Mudhoney: Grunge Grows Up (Mark Arm Interview)

Although considered by many as the Godfathers of grunge, Mudhoney was never as angst-ridden as Nirvana, never serious as Pearl Jam and never quite as metal-influenced as Alice In Chains or Soundgarden. Oh sure, they wore the flannel but their sound was closer to LA’s Jane’s Addiction than anything going on in Seattle. While the band was Sub Pop’s first real success story, they never took home the big paycheck like their contemporaries. However, the Mudhoney sound has been an influential piece in contemporary rock. Seventeen years since their debut, the mud boys have returned.

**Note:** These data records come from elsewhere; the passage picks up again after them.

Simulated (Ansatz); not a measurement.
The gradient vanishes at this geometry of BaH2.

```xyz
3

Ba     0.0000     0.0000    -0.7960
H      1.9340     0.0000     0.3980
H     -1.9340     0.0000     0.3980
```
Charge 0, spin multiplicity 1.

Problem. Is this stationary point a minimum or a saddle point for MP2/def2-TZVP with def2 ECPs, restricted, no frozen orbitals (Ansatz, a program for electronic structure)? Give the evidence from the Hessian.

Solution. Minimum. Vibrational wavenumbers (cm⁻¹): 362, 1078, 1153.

Mudhoney’s origins can be traced back to the suburbs of Seattle when Mark McLaughlin – who later took on the name Mark Arm- and some high school chums formed the band Mr. Epp and the Calculations in 1980. “We began as an imaginary band formed by a couple of kids at Bellevue Christian High. One of the guys, Darren Morey, later in Steel Pole Bathtub, actually knew how to play an instrument, drums. The rest of us played nothing,” remembers Arm. “We used to hang out in Darren’s bedroom and record things into a shitty old cassette recorder. His drums were the only “real” instruments we had at the time. We used whatever we could find around the house that would make a sound, the blender, the TV, the vacuum, the cat.”

Instead of taking proper lessons, the band taught themselves how to play. Arm purchased a no-name guitar and a Peavy amp from a pawn shop while Darren’s little brother agreed to join them on bass, “ It took me at least six months to realize that there was such a thing as tuning and a bar chord,” laughs Arm.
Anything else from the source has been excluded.